Banking regulator warns lenders not to become complacent about mortgages, expect rate rise with tight lending in 2017.

 Canada’s banking regulator warned lenders Monday to remain strict in the way they underwrite mortgages as a way of preventing crises for financial institutions if low interest rates rise and property values drop.

Jeremy Rudin of the Office of the Superintendent of Financial Institutions said prudent lending practices have never been more important because of the current economic environment.

“When house prices have been rising for several years and interest rates have remained at all-time lows, complacency can set in,” the superintendent told a meeting of mortgage professionals in Vancouver.

“Lenders might be led to believe that weak underwriting standards will be mitigated by ever-rising collateral values.”

He told reporters that the regulator is drawing on experience from the 2008 financial crisis by keeping an eye on the small percentage of lenders that fall outside the regulatory framework while also maintaining strong standards for those covered by the superintendent’s office to ensure economic stability.

“We get out in front of issues before they become widespread,” he said.

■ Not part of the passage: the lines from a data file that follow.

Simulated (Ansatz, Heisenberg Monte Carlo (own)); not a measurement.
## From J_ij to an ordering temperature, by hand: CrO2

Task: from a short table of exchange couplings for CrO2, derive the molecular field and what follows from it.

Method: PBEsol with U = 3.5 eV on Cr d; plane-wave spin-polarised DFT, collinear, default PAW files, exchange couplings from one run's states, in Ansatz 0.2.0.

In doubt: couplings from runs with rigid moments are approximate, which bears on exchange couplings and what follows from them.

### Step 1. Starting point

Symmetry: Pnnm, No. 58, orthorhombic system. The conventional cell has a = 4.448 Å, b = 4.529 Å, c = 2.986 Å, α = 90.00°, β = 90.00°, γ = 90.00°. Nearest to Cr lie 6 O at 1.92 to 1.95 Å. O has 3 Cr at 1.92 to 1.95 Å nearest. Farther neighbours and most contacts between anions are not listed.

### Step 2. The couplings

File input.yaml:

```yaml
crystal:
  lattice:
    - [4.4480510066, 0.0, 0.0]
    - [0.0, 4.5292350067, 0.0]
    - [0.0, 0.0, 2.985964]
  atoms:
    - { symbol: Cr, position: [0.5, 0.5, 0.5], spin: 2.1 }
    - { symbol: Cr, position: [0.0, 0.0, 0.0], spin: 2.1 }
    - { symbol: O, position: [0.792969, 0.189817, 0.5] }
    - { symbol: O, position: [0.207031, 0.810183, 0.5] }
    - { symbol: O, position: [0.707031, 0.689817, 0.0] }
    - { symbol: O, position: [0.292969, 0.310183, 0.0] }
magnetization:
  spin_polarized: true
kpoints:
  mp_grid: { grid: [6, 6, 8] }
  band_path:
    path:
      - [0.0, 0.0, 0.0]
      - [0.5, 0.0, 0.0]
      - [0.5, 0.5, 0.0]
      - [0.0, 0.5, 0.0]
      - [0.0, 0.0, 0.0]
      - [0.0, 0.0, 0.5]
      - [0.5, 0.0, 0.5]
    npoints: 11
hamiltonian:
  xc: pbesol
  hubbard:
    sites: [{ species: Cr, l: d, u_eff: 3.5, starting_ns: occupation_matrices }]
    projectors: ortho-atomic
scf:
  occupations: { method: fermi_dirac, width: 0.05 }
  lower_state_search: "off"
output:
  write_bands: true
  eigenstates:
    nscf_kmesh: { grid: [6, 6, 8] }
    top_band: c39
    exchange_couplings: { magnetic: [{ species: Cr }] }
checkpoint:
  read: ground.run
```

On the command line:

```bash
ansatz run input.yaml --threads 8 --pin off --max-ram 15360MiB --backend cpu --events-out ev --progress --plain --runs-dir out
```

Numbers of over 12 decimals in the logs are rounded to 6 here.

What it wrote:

Rudin’s speech touched on advice issued earlier this year on the industry’s practices, including verifying borrower income levels, managing higher-risk loans and ensuring adequate debt service ratios. He said the sound underwriting of mortgages relies on having reliable information about the borrower and the property that’s being purchased.

He mentioned the Bank of Canada’s concerns about increases in household borrowing and mortgage debt, in particular. Last summer, the central bank said the severity of the risks associated with a sharp correction in real estate prices in Vancouver and Toronto as well as from household financial stress have risen.